There’s no denying the All-Star Game is at least a little broken. So how do we fix it? Here are four ideas.
On Sunday, the NHL will descend on Nashville for the 61st All-Star Game. Depending on who you ask the game is either an institution, a showcase for the league’s best players, or a waste of time that resembles nothing like real hockey.
Over the past 10 years, especially, the game has lost some luster. It has been skipped five times due to either Olympic conflicts or lockouts, and has undergone several format changes.
There’s no denying the All-Star Game is at least a little broken. So how do we fix it? Here’s how:
MAKE TEAMS OF SIMILAR-STYLE PLAYERS
Sort the all-star squads into gangs based on player types. Think The Warriors. Instead of Central, Pacific, etc., we get the Playmakers, the Snipers, The Speedsters, the Grinders, the Power Forwards, the Enforcers. We get a window into which style beats which. The soft play that characterizes All-Star Games would favor the Playmakers, Snipers and Speedsters, sure, but maybe the Power Forwards or Grinders or Enforcers take exception to an excessive celebration and bite down on their mouth guards a bit. Maybe things get physical. The Enforcers as a team could become sentimental fan favorites, playing for pride, trying to prove they still belong in the NHL. And there would be no John Scott voting fiasco, as he’d be sorted among his proper player types this time. (Matt Larkin)

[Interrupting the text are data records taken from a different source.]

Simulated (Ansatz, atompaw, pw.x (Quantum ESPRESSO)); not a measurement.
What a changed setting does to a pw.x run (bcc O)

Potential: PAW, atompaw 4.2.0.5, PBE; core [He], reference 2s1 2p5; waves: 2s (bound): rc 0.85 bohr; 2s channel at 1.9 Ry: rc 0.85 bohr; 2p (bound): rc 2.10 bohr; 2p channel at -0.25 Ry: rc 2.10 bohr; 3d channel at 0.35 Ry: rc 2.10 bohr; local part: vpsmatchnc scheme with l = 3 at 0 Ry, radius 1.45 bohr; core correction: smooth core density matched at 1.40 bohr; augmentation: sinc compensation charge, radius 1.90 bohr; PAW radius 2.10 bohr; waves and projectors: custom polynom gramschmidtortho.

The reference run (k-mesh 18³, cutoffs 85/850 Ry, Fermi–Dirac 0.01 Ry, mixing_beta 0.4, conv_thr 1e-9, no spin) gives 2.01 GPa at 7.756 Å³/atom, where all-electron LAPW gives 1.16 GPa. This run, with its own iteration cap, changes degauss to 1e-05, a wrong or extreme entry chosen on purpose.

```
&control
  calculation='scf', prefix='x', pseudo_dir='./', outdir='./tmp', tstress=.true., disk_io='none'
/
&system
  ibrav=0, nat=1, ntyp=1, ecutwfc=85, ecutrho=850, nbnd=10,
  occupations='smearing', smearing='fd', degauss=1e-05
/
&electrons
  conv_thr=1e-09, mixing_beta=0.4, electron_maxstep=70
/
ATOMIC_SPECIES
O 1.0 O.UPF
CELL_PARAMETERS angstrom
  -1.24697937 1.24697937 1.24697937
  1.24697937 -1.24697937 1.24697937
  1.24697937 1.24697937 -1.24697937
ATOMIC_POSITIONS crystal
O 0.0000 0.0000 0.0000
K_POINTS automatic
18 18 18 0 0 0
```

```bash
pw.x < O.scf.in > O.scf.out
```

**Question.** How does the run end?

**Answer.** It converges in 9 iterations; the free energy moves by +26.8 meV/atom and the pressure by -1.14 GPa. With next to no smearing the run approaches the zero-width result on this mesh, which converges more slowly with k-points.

SCRAP POSITION AND TEAM REQUIREMENTS
When All-Star Game rosters were announced in early January, Blake Wheeler, then seventh in the NHL with 40 points in 40 games, was absent from the Central Division squad.
Jonathan Toews and Matt Duchene, both with fewer points than Wheeler then and now, made the roster ahead of the Jets winger. If it weren’t for the roster needing the best six forwards and three defenseman, Wheeler likely would have been named. Instead, defenseman Dustin Byfuglien got Winnipeg’s only spot on the Central team.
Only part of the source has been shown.